Ras wrote: ↑Thu May 21, 2020 2:37 pmAh that's a good point. If an engine fails to announce "analyze=0", then the analysis command would already yield an error. That's even easier to test and store.
That is how WinBoard does it. But only if the engine responds with the compliant error message (or in fact any message that contains the word 'analyze'). I think it would be overly paranoic to assume bay default that engines do not only lie about supporting 'analyze', but also would be non-compliant w.r.t. error messages.
It's also frustrating when you try to do stuff that randomly fails depending on the engine, which is the rule and not the exception with CECP engines specifically.

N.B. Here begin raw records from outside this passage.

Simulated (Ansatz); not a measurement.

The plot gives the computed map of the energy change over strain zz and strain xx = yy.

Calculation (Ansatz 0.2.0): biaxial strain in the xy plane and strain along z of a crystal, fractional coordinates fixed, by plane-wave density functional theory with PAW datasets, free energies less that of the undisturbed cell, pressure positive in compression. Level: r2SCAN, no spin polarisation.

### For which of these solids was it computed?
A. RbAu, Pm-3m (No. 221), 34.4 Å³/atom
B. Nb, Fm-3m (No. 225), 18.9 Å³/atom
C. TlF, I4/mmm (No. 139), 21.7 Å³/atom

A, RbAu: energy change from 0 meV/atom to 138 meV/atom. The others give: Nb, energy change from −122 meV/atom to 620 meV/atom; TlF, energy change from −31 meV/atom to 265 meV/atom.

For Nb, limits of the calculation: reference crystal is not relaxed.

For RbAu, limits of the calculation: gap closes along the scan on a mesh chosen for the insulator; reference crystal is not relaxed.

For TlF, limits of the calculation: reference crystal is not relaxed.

It is frustrating when the engine would not allow you to do what you want. But what you propose doesn't change that. At some point the engine will think long about a trivial move, and an impatient user will try to force it to move. When 'Move Now' is greyed out, he will be frustrated. When it is not, and he hits it, and nothing happens, he will be frustrated. So he will always be frustrated. Difference is that in case 1 he will blame the GUI, while in case 2 he will blame the engine.
Well rather just kill the engine process and restart it, that seems to be a good compromise.
No, that would be very bad. Killing the engine is a heavy measure, which should not be undertaken without explicit user approval. The user asked for 'Move Now', and killing the engine will not accomplish that. A restarted engine would have to redo all the thinking, and likely take just as long as the previous one, so the excessively long time it already had been thinking that made the user so impatient that he felt the need to intervene will have been wasted, and will now have to be suffered again, as the "?" command will not become magically implemented by restarting the engine. So this is a disastrously bad 'solutution'. The thing most closely to what the user wanted is let the engine complete its thinking; there is no way he could get a move from thi engine any faster than that.
The idea is making that mess of the CECP ecosystem somewhat bearable to the user.
Well, I would not be surprised if that mess mainly existed in your imagination. Do you have actual examples of serious CECP engines that misbehave? That sub-1000-Elo engines are crappy in every respect should of course not surprise anyone. And that most engines do not implement Move Now should just be common knowledge; the CECP specs define it as an optional command. That doesn't make it an "unbearable mess" anymore than the fact that some UCI engines support UCI_Chess960 and others don't makes UCI an unbearable mess.